KR: Is your school affected by common core at all?

SG: No. One of the advantages of working in a private school is that you are are not required to follow Common Core. You have the ability to make curricular decisions to support the needs of your students and school community.

KR: PS234 was a fascinating school to work in. The whole social studies work, which is going to be phased out because of common core, was brilliant.

SG: Brilliant! It is the basis of everything I continue to do. It is the core foundation of everything. I begin with a what the students are wondering about and teach to that. I have the flexibility to take a trip to the park, bookstore, bakery...wherever, to conduct research and interview workers. It’s real learning in action.

KR: And the way teachers planned together made everything so much richer.

SG: It was so rich, and there was so much positive collaboration, yet still room for a teacher’s choice and flexibility. Our meetings were well run and based in conversations about teaching and learning. I also think they were so productive because regardless of years teaching, we all believed in the approach and came from a similar “progressive teaching” mindset. The end of study celebrations were my favorite, it was an opportunity for students to share learning with family, friends and the school community, which in turn supported a wonderful home school connection. It was also a way for me to tap into my creative spirit. Where else could I have been a part of turning the classroom into a bakery, a shoe store, a restaurant, and produced two student written and led musicals on snails and bookstores… among many other things! In fact, I wouldn’t be teaching if I wasn’t able to continue working this way.

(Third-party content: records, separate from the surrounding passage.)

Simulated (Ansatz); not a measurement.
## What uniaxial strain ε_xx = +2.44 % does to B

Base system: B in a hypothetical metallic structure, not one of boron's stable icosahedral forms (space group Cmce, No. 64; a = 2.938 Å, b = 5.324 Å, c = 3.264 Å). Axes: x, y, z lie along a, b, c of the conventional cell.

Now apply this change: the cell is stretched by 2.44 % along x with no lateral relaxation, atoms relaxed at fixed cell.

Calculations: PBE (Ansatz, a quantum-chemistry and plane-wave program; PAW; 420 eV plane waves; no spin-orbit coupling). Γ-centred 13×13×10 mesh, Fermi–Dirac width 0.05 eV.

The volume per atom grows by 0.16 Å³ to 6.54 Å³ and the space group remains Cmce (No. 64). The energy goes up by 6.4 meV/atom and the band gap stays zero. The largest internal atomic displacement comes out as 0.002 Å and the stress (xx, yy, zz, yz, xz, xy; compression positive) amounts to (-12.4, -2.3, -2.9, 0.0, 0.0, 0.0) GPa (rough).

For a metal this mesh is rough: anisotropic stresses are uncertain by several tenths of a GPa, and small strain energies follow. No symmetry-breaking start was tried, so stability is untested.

KR: I think people are leaving in droves because common core is changing so much of what you can do.

SG: It’s hard to visualize the changes. It was so magical, and you know what we did a lot of? We went into to each other’s classrooms and there were so many inter-classroom visits. That was very special. We learned from each other constantly. Learning was visible throughout the buildingclassroom celebrations were open to the entire school community. There was also an aesthetic quality to the work we did and to the overall school environment that I really appreciated. I believe it was a crucial element that added to the overall feel and cohesiveness of learning and environmental design throughout the building. In addition to further developing my interest in classroom & school design, I have also evolved to learn that studies at that time were not very organic. It was not an emergent curriculum.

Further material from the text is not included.